1942. In World War II, the Battle of the Coral Sea begins with an attack by aircraft from the United States aircraft carrier Yorktown on Japanese naval forces at Tulagi Island in the Solomon Islands. The Japanese forces had invaded Tulagi the day before.
1946. In San Francisco Bay, US Marines from the Treasure Island Marine Barracks stop a two-day riot at Alcatraz federal prison. Five people are killed in the riot. Alcatraz, known as "America's Devil's Island," has since been closed. (See picture.)
1948. Norman Mailer's first novel,
The Naked and the Dead, is published. The publishers persuaded Mailer to use the euphemism "fug" in lieu of "fuck" in his novel.
1954. American actress Pia Zadora is born Pia Alfreda Schipani in Hoboken, New Jersey, of part Polish and Italian descent. She adapted part of her mother's maiden name (Zadorowski) as her stage name.
Her first film appearance was in 1964's infamous
Santa Claus Conquers the Martians, as Girmar, a young Martian girl. She won a Golden Globe as 1982's "Most Promising New Star," but also won "Worst New Star" in the 1982 Golden Raspberry Awards.
She won the now defunct "Best New Star of the Year" Golden Globe for the film
Butterfly despite the fact that she actually made her acting debut eighteen years earlier. There were rumors that her husband, Israeli multimillionaire Meshulam Riklis, who financed the movie, bribed the critics.

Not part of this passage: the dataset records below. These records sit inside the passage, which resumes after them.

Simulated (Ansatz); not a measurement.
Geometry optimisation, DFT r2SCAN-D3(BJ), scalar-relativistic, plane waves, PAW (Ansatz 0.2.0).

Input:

Zadora garnered both attention and ridicule that year by posing for the press cavorting in a public fountain and wearing a g-string Maillot swimsuit. This resulted in many photos of her and her shapely "can" at the event with a seemingly appropriate homonym, the Cannes Film Festival. (See pictures.)
She has attained some success as a singer, and has had several hit singles throughout the world. In 1984, she received a nominationfor a Grammy Award for Best Female Rock Vocal Performance. Her cover version of the Shirley Ellis hit,
The Clapping Song, reached the U.S. Top 40 in 1983, and she had a minor hit with a duet with Jermaine Jackson titled
When The Rain Begins To Fall in 1984. In Germany, this song was a #1 hit for four weeks, and in France it also was a major hit.
An urban legend has frequently been circulated that Zadora once starred in a production of
The Diary of Anne Frank, in which her performance was so bad that an audience member yelled "She's in the attic!" when the Nazis showed up.
1953. Ernest Hemingway is awarded the Pulitzer Prize for
The Old Man and the Sea.
1961. In the American civil rights movement, "Freedom Riders" begin a bus trip through the South. Freedom Riders were civil rights activists who rode interstate buses into the segregated southern United States in 1961 and following years to test the United States Supreme Court decisions
Boynton v. Virginia (1960) and
Irene Morgan v. Commonwealth of Virginia (1946). The first Freedom Ride left Washington, D.C., on May 4, 1961 and was scheduled to arrive in New Orleans on May 17.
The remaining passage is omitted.